Description of problem (please be detailed as possible and provide log snippests): After deleting Storage Cluster with KMS integration and reinstalling it 3 times, the cluster is in error state with errors in rook-ceph-operator pod: 2021-03-09 14:39:33.879492 E | clusterdisruption-controller: failed to check cluster health: failed to get status. timed out . : exit status 1 I tried to delete cluster after that but it got stuck with errors: 2021-03-09 15:02:14.601227 I | ceph-cluster-controller: deleting ceph cluster "ocs-storagecluster-cephcluster" 2021-03-09 15:02:14.623083 E | ceph-cluster-controller: failed to reconcile. failed to get mon secret, no cleanup: failed to get cluster info: not expected to create new cluster info and did not find existing secret 2021-03-09 15:10:22.283342 E | clusterdisruption-controller: failed to check cluster health: failed to get status. timed out . : exit status 1 Version of all relevant components (if applicable): OCS ocs-operator.v4.7.0-284.ci OCP 4.7.0-0.nightly-2021-03-06-183610 Can this issue reproducible? I am not sure. Can this issue reproduce from the UI? partially Steps to Reproduce: 1. Install OCP and OCS operator, set Vault KMS server. 2. Create OCS Storage cluster with cluster-wide encryption that uses Vault. 3. Delete the cluster after installation is completed. 4. Delete kms resources because of https://bugzilla.redhat.com/show_bug.cgi?id=1925249 5. Repeat steps 2-4 multiple times (it took 3-4 times in my case). Actual results: Cluster is in broken state and can not be easily deleted. Expected results: Cluster should work. Uninstallation and installation of cluster should work. Additional info:
Neha, it looks like the cluster is already gone when the deletion is requested, at least some resources are gone, the "rook-ceph-mon" secret.
@shan Even if some resources are gone should not we proceed with the uninstall from the rook. In ocs-operator, we do not have any control over these resources. So I don't think we can fix this in the ocs-operator.
Probably a rook issue, please change the component accordingly if not. Assigning it to Nitin as he is taking a look.

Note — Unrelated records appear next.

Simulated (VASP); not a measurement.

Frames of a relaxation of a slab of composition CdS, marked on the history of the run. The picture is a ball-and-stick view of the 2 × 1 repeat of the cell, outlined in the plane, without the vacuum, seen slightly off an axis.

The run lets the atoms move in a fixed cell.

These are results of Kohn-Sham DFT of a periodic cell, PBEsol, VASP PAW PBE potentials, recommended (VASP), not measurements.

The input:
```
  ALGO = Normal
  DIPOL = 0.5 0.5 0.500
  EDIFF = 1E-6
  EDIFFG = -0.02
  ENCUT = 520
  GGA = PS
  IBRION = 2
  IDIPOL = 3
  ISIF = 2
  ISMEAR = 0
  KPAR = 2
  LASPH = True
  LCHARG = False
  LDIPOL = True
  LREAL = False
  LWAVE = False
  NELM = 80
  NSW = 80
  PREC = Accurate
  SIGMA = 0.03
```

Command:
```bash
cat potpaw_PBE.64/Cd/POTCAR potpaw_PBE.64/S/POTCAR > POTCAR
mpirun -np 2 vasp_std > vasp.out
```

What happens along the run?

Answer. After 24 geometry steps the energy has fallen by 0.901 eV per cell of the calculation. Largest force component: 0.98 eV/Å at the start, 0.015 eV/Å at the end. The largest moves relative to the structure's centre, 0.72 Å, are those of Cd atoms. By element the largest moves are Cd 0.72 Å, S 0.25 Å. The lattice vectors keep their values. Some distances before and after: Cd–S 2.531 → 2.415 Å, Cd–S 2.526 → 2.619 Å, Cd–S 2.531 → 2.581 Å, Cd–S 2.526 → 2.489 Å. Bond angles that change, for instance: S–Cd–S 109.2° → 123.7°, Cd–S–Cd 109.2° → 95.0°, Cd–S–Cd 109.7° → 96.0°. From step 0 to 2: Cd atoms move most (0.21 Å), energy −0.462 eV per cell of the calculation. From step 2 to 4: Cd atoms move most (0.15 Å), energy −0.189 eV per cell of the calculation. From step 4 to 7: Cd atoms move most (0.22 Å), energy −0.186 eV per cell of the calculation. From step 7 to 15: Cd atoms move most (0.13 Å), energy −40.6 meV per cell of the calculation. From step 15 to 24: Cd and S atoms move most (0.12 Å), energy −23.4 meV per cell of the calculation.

Looking at the rook logs, I think the last clean up was performed on a cluster that was already in a bad state. second last cleanup was successful. But something triggered a new cluster creation in an empty namespace. 2021-03-09 14:29:27.583680 I | ceph-spec: adding finalizer "cephcluster.ceph.rook.io" on "ocs-storagecluster-cephcluster" 2021-03-09 14:29:27.606337 I | ceph-cluster-controller: reconciling ceph cluster in namespace "" 2021-03-09 14:29:27.606386 I | ceph-cluster-controller: clusterInfo not yet found, must be a new cluster 2021-03-09 14:29:27.655199 E | ceph-cluster-controller: failed to reconcile. failed to reconcile cluster "ocs-storagecluster-cephcluster": failed to configure local ceph cluster: failed to perform validation before cluster creation: failed to validate kms connection details: failed to fetch kms token secret "ocs-kms-token": an empty namespace may not be set when a resource name is provided 2021-03-09 14:29:28.655412 I | ceph-cluster-controller: reconciling ceph cluster in namespace "" 2021-03-09 14:29:28.655485 I | ceph-cluster-controller: clusterInfo not yet found, must be a new cluster
@Santosh In this code snippet, instead of failing the reconcile, how about if we just log the error, skip the cluster cleanup, and allow the finalizer to be removed? monSecret, clusterFSID, err := r.clusterController.getCleanUpDetails(cephCluster.Namespace) if err != nil { // log the error instead of failing the reconcile return reconcile.Result{}, errors.Wrap(err, "failed to get mon secret, no cleanup") }
Acking so we can get this fix in for 4.7.
Also proposing as a blocker since it's a small fix, low risk, and improves the uninstall in corner cases.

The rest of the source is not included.